Each project day is fully dedicated to project work, except for maybe external inspirational lectures in the morning. The group decides exactly where they want to work on the project, how they want to work on the project, how do distribute the workload etc. We encourage strongly to parallelize work during the project, because there are a lot of tasks to do, but it it is important that all group members at least have some understanding of the whole project.

Remember that the focus of the project work is not to demonstrate that you can work with the biggest and baddest deep learning model, but instead that you show that you can incorporate the tools that are taught throughout the course in a meaningful way.

Also note that the project is not expected to be very large in scope. It may simply be that you want to train X model on Y data. You will approximately be given 4 full days to work on the project. It is better that you start out with a smaller project and then add complexity along the way if you have time.

Day 1

The first project days is all about getting started on the projects and formulating exactly what you want to work on as a group.

  1. Start by brainstorming projects! Try to figure out exactly what you want to work with and begin to investigate what third party package that can support the project.

  2. When you have come up with an idea, write a project description. The description is the delivery for today and should be at least 300 words. Try to answer the following questions in the description:

    • Overall goal of the project
    • What framework are you going to use and you do you intend to include the framework into your project?
    • What data are you going to run on (initially, may change)
    • What models do you expect to use
  3. (Optional) If you want to think more about the product design of your project, feel free to fill out the ML canvas (or part of it). You can read more about the different fields on canvas here.

  4. After having done the product description, you can start on the actual coding of the project. In the next section, a to-do list is attached that summaries what we are doing in the course. You are NOT expected to fulfill all bullet points from week 1 today.

The project description will serve as an guideline for us at the exam that you have somewhat reached the goals that you set out to do. By the end of the day, you should commit your project description to the README.md file belonging to your project repository. If you filled out the ML canvas, feel free to include that as part of the README.md file. Also remember to commit whatever you have done on the project until now. When you have done this, go to DTU Learn and hand-in (as a group) the link to your GitHub repository as an assignment.

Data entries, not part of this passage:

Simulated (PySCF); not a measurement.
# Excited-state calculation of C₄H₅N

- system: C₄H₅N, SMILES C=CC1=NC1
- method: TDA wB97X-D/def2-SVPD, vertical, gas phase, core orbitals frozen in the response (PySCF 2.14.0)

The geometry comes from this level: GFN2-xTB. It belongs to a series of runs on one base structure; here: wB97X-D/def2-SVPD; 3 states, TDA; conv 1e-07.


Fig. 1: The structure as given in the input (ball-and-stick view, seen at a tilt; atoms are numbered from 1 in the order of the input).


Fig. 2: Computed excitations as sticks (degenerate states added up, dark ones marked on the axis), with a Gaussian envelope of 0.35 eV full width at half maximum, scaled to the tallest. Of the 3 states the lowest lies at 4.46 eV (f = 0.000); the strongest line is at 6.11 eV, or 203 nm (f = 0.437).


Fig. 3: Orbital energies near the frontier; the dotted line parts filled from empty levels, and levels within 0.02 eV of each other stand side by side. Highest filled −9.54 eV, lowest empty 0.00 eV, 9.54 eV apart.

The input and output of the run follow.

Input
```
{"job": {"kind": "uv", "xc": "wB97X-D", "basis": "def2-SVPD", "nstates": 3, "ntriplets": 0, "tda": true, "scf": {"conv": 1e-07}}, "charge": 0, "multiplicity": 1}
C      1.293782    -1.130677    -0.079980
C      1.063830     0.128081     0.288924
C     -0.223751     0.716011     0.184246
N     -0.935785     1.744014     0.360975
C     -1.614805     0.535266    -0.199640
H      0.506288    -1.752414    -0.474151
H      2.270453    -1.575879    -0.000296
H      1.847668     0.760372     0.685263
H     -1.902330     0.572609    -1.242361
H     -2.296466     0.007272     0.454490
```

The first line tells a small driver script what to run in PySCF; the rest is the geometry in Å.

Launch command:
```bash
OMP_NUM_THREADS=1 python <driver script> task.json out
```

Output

We will briefly (before next Monday) look over your GitHub repository and project description to check that everything is fine. If we have any questions/concerns we will contact you.

Day 2

The goal for today is simply to continue working on your project. Start with bullet points in the checklist from week 1 and continue with bullet points for week 2.

Day 3

Continue working on your project, today you should hopefully focus on the bullet points in the checklist from week 2. There is no delivery for this week, but make sure that you have committed all your progress at the end of the day. We will again briefly look over the repositories and will reach out to your group if we are worried about the progression of your project.

Day 4

We have now entered the final week of the course and the second last project day. You are most likely continuing with bullet points from week 2, but should hopefully begin to look at the bullet points from week 3 today. These are in general much more complex, so we recommend looking at them until you have completed most from week 2. We also recommend that you being to fill our report template.

Day 5

Today you are finishing your project. We recommend that you start by creating a architechtual overview of your project similar to this figure. I recommend using draw.io for creating this kind of diagram, but feel free to use any tool you like. Else you should just continue working on your project, checking of as many bullet points as possible. Finally, you should also prepare yourself for the exam tomorrow.

Project checklist

Please note that all the lists are exhaustive meaning that I do not expect you to have completed very point on the checklist for the exam.

Week 1

  • Create a git repository
  • Make sure that all team members have write access to the GitHub repository
  • Create a dedicated environment for you project to keep track of your packages
  • Create the initial file structure using cookiecutter
  • Fill out the make_dataset.py file such that it downloads whatever data you need and
  • Add a model file and a training script and get that running
  • Remember to fill out the requirements.txt file with whatever dependencies that you are using
  • Remember to comply with good coding practices (pep8) while doing the project
  • Do a bit of code typing and remember to document essential parts of your code
  • Setup version control for your data or part of your data
  • Construct one or multiple docker files for your code
  • Build the docker files locally and make sure they work as intended
  • Write one or multiple configurations files for your experiments
  • Used Hydra to load the configurations and manage your hyperparameters
  • When you have something that works somewhat, remember at some point to to some profiling and see if you can optimize your code
  • Use Weights & Biases to log training progress and other important metrics/artifacts in your code. Additionally, consider running a hyperparameter optimization sweep.
  • Use Pytorch-lightning (if applicable) to reduce the amount of boilerplate in your code

Week 2

  • Write unit tests related to the data part of your code
  • Write unit tests related to model construction and or model training
  • Calculate the coverage.
  • Get some continuous integration running on the GitHub repository
  • Create a data storage in GCP Bucket for you data and preferable link this with your data version control setup
  • Create a trigger workflow for automatically building your docker images
  • Get your model training in GCP using either the Engine or Vertex AI
  • Create a FastAPI application that can do inference using your model
  • If applicable, consider deploying the model locally using torchserve
  • Deploy your model in GCP using either Functions or Run as the backend

Week 3

  • Check how robust your model is towards data drifting
  • Setup monitoring for the system telemetry of your deployed model
  • Setup monitoring for the performance of your deployed model
  • If applicable, play around with distributed data loading
  • If applicable, play around with distributed model training
  • Play around with quantization, compilation and pruning for you trained models to increase inference speed

Additional

  • Revisit your initial project description. Did the project turn out as you wanted?
  • Make sure all group members have a understanding about all parts of the project
  • Uploaded all your code to github

Exam

The exam consist of a written and oral element, and both contributes to the overall evaluation if you should pass or not pass the course.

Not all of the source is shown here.